VIENNA (Reuters) - The EU is set to start accession talks with Serbia very soon,

the 28-nation bloc's enlargement commissioner said on Thursday at a Western Balkans summit in Vienna.

"The atmosphere is such that we should very soon start official accession talks with Serbia," EU enlargement commissioner Johannes Hahn said after Serbia and its ex-province Kosovo acted to help overcome decades of animosity.

They signed energy and telecoms pacts on Tuesday after EU-mediated talks in Brussels. Under the deal, Serbs in northern Kosovo will enjoy greater rights and be able to manage some issues such as the local economy and education, and have access to funding from Belgrade.

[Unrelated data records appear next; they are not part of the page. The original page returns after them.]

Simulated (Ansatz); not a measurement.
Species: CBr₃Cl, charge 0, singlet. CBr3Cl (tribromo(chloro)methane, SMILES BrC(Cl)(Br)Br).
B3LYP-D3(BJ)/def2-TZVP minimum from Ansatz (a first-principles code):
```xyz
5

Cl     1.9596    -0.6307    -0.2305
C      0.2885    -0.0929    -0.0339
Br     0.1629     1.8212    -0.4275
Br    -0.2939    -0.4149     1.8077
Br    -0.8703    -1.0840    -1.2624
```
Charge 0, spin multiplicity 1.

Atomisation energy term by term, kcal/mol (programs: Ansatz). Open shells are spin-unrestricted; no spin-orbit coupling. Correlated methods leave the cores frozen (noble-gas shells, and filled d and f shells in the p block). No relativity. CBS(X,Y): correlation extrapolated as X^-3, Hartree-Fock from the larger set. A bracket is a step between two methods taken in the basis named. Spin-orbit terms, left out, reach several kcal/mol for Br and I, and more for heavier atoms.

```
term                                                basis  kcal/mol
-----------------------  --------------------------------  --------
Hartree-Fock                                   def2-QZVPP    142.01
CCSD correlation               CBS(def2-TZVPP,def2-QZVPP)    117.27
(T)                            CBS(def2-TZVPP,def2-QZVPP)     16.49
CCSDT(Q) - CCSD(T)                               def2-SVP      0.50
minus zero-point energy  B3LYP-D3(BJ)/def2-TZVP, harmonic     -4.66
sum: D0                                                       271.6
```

Serbia's hopes of opening the first chapter in EU accession talks hinge to a significant extent on it improving relations with Kosovo. The former Serbian region declared independence in 2008 almost a decade after an insurgency in which NATO intervened with air strikes to stop killings and expulsions of Kosovo Albanian civilians by Serbian security forces

Serbian Foreign Minister Ivica Dacic said at the Vienna summit that launching accession talks would be the best way to help Belgrade deal with an influx of migrants from conflict zones in the Middle East, Africa and Asia.

Since the start of 2015, he said, some 94,000 migrants mainly from Syria and Afghanistan have registered in Serbia after transiting EU states such as Greece, Bulgaria and Romania.

Most of them want to go on to more affluent western EU countries such as Germany and Sweden by crossing from Serbia into Hungary, the start of the EU's Schengen zone of passport-free travel. But Hungary has begun building a 175-km (110-mile) fence along the frontier to try to halt the influx.

"There is no need to wait for ...any other date next year. Instead of erecting walls, open accession talks," Dacic said

German Foreign Minister Frank-Walter Steinmeier said Western Balkan countries need to work on improving conditions in their own countries since 40 percent of refugees arriving in Germany had arrived from such states.

Germany expects to receive 800,000 migrants this year.